Accordingly, the review aims to note there the investment can focus on to maximise economic growth and speed up the recovery. This will look at infrastructure outside of ports such as road and rail links but also broadening out to assess energy and digital capabilities.
Therefore, BPA is calling ports to issue an inventory of required external improvements to connectivity infrastructure. This will be used to examine the progress made since the Department for Transport’s English Port Connectivity Study two years ago; broadening this out to all ports around the UK, as well as looking at digital connectivity, energy capacity, in addition to transport needs.
It is stated that the British ports are commercially managed, operating strategically and financially independent of Government, with some exceptions. UK port infrastructure investments are privately financed; investments are market-led and £1.7bn is currently in the pipeline around the UK.
Although ports ask for very little from the Government, they do rely on public investment in external infrastructure to stay competitive.

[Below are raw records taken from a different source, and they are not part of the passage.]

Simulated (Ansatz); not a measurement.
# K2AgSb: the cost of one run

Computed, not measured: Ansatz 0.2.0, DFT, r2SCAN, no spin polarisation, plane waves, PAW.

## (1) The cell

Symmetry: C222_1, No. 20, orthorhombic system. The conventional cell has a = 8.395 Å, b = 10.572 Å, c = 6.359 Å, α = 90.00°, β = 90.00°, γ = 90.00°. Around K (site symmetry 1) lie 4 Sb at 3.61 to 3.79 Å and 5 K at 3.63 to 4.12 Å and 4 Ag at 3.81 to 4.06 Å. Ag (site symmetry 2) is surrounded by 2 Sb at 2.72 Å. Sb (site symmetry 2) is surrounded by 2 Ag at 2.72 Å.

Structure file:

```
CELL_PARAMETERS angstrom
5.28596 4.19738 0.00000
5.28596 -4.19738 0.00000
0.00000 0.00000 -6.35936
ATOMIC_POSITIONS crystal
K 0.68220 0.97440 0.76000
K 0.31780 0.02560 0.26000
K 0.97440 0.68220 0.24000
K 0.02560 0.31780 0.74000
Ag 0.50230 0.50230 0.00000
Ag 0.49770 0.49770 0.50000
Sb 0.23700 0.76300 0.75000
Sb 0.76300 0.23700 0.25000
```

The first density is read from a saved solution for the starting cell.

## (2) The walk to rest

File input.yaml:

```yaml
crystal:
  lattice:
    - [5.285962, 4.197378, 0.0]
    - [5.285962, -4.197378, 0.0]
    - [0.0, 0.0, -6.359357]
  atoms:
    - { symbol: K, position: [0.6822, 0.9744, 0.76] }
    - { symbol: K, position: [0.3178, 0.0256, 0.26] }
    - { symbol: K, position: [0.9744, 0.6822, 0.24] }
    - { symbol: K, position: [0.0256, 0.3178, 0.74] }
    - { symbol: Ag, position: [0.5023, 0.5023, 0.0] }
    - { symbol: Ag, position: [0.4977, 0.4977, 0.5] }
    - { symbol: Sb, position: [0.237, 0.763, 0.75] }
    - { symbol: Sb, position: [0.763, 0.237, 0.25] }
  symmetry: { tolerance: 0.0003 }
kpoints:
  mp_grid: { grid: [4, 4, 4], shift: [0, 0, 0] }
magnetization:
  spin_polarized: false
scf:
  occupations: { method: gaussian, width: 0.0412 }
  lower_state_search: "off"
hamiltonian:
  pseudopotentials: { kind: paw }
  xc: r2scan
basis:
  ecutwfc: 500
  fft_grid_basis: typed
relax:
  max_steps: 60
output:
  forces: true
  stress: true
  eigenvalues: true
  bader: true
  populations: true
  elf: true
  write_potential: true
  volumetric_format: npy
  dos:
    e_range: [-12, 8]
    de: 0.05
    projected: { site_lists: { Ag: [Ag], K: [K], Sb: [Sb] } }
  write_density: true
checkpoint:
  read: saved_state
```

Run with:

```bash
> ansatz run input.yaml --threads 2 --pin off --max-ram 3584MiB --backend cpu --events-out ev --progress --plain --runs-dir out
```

Phoebe Warneford-Thomson, Policy and Economic Analyst at the British Ports Association, who is leading the Review, stated that
The BPA has previously welcomed the government’s ‘levelling-up’ agenda, but now we ask that they consider how to bring ports into this, especially given their economic significance in coastal communities.
Concluding, BPA is inviting ports to send an inventory of required public infrastructure improvements and upgrades, so they can highlight to the government where investment should be focused.